Published: November 10, 2016
Why now?
It’s one of the basic questions of publishing. Why should your book be read right now? What makes it relevant to your target audience?
If you can answer this question convincingly, you’ll be amazed to see how many people listen to what you have to say.
Two of our authors at Barlow Books are a perfect illustration of this crucial rule. Both are young—younger than the Millennials. And both have their finger on the pulse of something important in the world right now.
I was thinking about this as I watched 17-year-old Clare Morneau step up to the podium at The Walrus Talks in Toronto on Wednesday night. The topic was Africa, but we in the audience were all a little groggy from the political explosion the night before.
Clare told the story behind her hot new book, Kakuma Girls, which has won a coveted Heather’s Pick. This is a story of teenage girls at a refugee camp in Africa who, against all odds, dream about being a neurosurgeon or a lawyer, or about having inspired, loving lives. Dreams that we all like to dream. Clare has been on an amazing media roll. That morning, she spoke to 16,000 young people at We Day in Ottawa. She got her picture taken with Prime Minister Justin Trudeau, and entertainer Paula Abdul, whom we all loved in the late great American Idol.

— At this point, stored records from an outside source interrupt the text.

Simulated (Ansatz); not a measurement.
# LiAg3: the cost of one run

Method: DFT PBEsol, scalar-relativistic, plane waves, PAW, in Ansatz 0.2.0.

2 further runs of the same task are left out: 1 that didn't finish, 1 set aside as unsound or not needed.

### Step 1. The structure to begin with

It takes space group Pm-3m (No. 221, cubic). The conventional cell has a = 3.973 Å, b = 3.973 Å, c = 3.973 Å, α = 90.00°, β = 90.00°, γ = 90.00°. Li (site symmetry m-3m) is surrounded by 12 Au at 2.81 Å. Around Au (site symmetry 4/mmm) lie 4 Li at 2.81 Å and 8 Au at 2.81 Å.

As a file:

So why has she been all over the media? Timing, for one thing. It’s an inspired, authentic story, just what you need at a time when the world (the U.S. and the U.K.) seems to be shutting their doors to the outside world, especially places like war-torn Africa. The broad media play means that bookstores are eager to stock her books on the shelves. It’s helping Clare get her message out about the desire of the Kakuma Girls to get an education. Revenues from all books sold will go to the education of the Kakuma Girls, by the way.
The other example of beautiful timing is 24-year-old Eric Termuende. His new book, Rethink Work, is hot off the press and goes on sale next February. Eric says that the impact of technology has finally changed the way we work, and it’s driving one of the biggest problems in business today—high, expensive turnover. His solution? It doesn’t really matter what you do on the job. What counts is how you work, who you work with and why. If you get it right, you’ll have a productive loyal partner at work. If not, that young person will walk out the door after two years, taking all your expensive training with him, or her.
Eric is speaking all over the place these days. (He’s represented by National Speakers Bureau.) And just a few days ago, he was profiled in Forbes, the high-profile U.S. business magazine. That’s big stuff for a kid just a few years out of the University of Calgary.
So why is Rethink Work so hot now? I asked Eric about that earlier this week. It may be because there’s a lag between the time the technology is introduced and when the real social impact is felt, he said. Facebook and Twitter were revolutionary, because they brought us social media. But the true impact on how we behave at work hasn’t been felt until now, when young people under 35 are the biggest group in the working world. They come to work with different assumptions—that work and life are integrated, and not separated from one another, for example. If the way they work doesn’t jive with the company’s way, it’s all too easy (via the Internet) to find another workplace that claims to offer something better.
Timing counts, as Clare and Eric both show. When you write about something that your audience, whoever they are, needs to know now, they will listen to you—in traditional media and social media.
And if they listen to you, they’ll have a good reason to buy your book.